I have had very few words or pictures coming my way...most of the time my head is so overflowing with words, ideas, and plans that I sometimes feel like I am drowning in my own head. Things just can't come out fast enough before there space is filled with something else.
Lately though, things have been different...
my mind is blank. There are no pictures to paint...there are no words to type...it is simply blank. Call it what you will...but I call it being in a funk.
I think it all started when the first Christmas letter came. Do you know what I am talking about?...those well-meaning letters where the joyous occasions of families are rehashed in about four paragraphs. Maybe you even write one yourself. I don't.

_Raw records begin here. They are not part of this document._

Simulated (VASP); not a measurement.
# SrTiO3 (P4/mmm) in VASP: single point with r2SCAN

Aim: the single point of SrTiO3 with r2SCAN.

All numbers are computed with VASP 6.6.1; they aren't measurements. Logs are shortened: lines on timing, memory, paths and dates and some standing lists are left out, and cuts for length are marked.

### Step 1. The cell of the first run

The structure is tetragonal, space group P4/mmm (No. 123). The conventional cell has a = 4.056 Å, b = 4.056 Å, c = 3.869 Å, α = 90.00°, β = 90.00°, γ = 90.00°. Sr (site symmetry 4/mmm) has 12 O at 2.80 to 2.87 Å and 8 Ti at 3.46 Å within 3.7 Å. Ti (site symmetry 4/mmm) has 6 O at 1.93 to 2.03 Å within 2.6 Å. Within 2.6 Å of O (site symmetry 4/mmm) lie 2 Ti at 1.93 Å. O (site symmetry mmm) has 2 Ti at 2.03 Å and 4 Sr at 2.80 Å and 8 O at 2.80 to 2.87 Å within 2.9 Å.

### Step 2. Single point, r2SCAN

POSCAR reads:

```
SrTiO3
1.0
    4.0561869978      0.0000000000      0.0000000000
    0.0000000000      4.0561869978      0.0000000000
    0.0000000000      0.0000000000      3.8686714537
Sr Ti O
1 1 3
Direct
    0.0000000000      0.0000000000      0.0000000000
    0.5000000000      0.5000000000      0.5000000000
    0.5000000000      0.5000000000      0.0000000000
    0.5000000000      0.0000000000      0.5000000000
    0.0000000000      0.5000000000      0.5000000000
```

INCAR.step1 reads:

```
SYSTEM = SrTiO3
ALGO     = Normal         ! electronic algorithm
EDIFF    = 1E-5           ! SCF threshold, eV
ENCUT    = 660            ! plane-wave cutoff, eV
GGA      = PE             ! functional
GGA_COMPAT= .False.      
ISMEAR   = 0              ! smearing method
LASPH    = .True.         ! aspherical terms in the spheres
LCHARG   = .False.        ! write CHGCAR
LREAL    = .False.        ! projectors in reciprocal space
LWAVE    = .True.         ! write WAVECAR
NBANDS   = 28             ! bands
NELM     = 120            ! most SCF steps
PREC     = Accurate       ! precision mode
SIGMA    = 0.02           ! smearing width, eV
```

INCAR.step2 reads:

The one that came first was from friends (and yes I do mean friends...Dork and I truly think they are great people) but it was their letter that started it all. You see in a space of year they had accomplished so much...it all served to remind me just how little we had. The second letter came (once again friends...dear friends...close friends...and perhaps one of the best friends I ever had). I read all the great things they were teaching their children...generosity and giving back to the community. The volunteering they had done as a family. It made me proud, embarrassed, and sad all at the same time. I was so proud of my friend and her family. She is and always has been a great mother. It made me embarrassed of how little I give back to my own community...and it made me sad to realize that my own days and nights have been so involved with homeschooling and trying to get through the day to day little things that make Quirky....well Quirky that I neglected something so very important. Teaching her that their is something bigger than our own little microcosm....that their is a whole world out there and sometimes that world needs our help.
One would have thought that at this point I would have decided to move forward and make a plan to get involved. Nope...I took another route. I decided to have myself a big fat PITY PARTY. We can't do this because......Quirky wouldn't be able to do.....BLAH BLAH BLAH....whine whine whine. The thing is this pity party has gone on long enough...and well its time to send the unwanted guests home and try thinking on the positive side again. This is what I am thinking....
1. GET QUIRKY INVOLVED IN HER COMMUNITY!!! How? I have no ideas yet...any suggestions?
2. Have enough activities to fill our own christmas letter...and not stuff like Quirky ate her dinner without us having to use the vacuum to clean up! (although that would be quite an accomplishment)
Can I do this? I really have no idea...we'll just have to wait and see.